QUESTION: In several areas of my business I could use your counsel and help implementing or improving. I am already getting retainers, candidates, and plenty of work given my experience and specialization with holding national and regional leadership positions in the industry and disciplines. What I need help with is converting my business from a 1-man operation to a 2 or 3-person operation so that I can increase my production capabilities without losing the quality of work and service my clients have come to expect. I need help hiring an admin and other hiring support staff, virtual or local, and setting up internal processes so that each job and candidate that I agree to work with has a higher percentage of being placed or filled. I have not accepted much work offered to me because I do not want to tarnish my reputation, but I am at a point in my life that I know I want to build my business and increase my production. – David, MA

ANSWER: David, that is a common dilemma. It was my dilemma. In the mid-1990s I was doing $300,000 to $500,000 a year which was what I could do without a lot of help, where I did not have to tarnish my reputation, where I could put my seal of approval on every candidate that we sent out, because my clients trusted me. I did not waste their time with bad candidates, which is what I am reading between the lines here is going on with you, and that is fantastic.   

We were at probably a $30,000 to $50,000 burn rate. I had one part-time person helping me recruit, but I was interviewing their candidates before they went out. I was flown out to Cisco and they wanted to give me a project on retainer, but I had to commit to filling 14 position a month.  
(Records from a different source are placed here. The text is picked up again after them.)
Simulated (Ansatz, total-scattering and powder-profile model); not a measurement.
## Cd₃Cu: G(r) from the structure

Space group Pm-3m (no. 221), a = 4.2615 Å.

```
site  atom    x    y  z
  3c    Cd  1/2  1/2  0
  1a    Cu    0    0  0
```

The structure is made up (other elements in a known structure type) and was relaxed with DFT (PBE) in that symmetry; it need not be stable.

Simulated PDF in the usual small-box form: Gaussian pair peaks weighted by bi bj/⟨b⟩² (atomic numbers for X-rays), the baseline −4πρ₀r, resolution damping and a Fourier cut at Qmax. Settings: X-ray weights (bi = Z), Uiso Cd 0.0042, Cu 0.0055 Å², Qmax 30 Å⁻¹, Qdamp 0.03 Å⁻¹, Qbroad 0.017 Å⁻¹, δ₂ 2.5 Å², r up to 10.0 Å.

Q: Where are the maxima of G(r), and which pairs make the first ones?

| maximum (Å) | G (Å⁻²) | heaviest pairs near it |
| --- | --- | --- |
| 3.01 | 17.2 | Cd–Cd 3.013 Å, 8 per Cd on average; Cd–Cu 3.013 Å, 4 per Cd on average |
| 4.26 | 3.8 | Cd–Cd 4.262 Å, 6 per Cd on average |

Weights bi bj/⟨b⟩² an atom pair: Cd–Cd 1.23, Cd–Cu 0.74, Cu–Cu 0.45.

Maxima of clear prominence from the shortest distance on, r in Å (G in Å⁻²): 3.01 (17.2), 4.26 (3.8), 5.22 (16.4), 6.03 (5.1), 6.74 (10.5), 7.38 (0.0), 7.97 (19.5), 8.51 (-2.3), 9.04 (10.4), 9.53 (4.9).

Again, it was me and a part-time person, and we were already generating significant, 2 or 3 placements a month.  Cisco asked if we could handle it if they gave me the project. Because they loved my process, I said, absolutely. On the flight back from San Jose I had to figure out how do it. It was hiring humans that I could create into mini-me’s.    

One of the keys is not hiring anyone with recruiting experience. My philosophy in hiring recruiters has always been I would rather train than retrain. If I bring somebody in who I can mentor and teach the craft and the art of executive search, they do not come in with any preconceived notions. The only way they are going to know how to recruit is the way I taught them. 

They can bring their life skills. They can bring their moxie. They can bring their world experience, which is all valuable. But they are going to rely on me specifically for a recruiting process, and that is what I would recommend for you. You hire people and all they do for you is recruit. In the early weeks you will need to double check their work when recruiting candidates for your job orders. Is everything that they said there, is it there? You know how to qualify, so I do not have to teach you that.  

What you are going to learn when you do that, is after 2 or 3 months they are going to say, Mike, our client should interview this person because she is fantastic in these 3 areas. Here is why she is fantastic in area A, here is why she is fantastic in area B, and here is why she is fantastic in area C, and here is why she is a little light in area D. Then you are going to call the candidate. They are going to do this a few times in a row, and you are going to find out that the candidate is exactly as the person described because you have done a great job teaching them that. Then at that point I stop calling the candidates.  

That is how I went from a half a million dollar desk to a $2.2 million desk. I went to a $3 million business, but I created 5 or 6 mini-me’s at any given time that were recruiting on things I brought in because like you, I was well known in my space. I had a great reputation. We did not waste our client’s time. We found them great talent when nobody else could in a really tight market. The exact number I believe was $2,143,000 that we did. The average fee was $22,500, so just a hair under 100 placements as a desk. I could manage that, but I could not talk to every one of those candidates, nor did I have to.  

I went from that part-time person in 1997 to a team in a year and a half of several recruiters. Because with your abilities to bring in business this thing can multiply quickly, very, very quickly.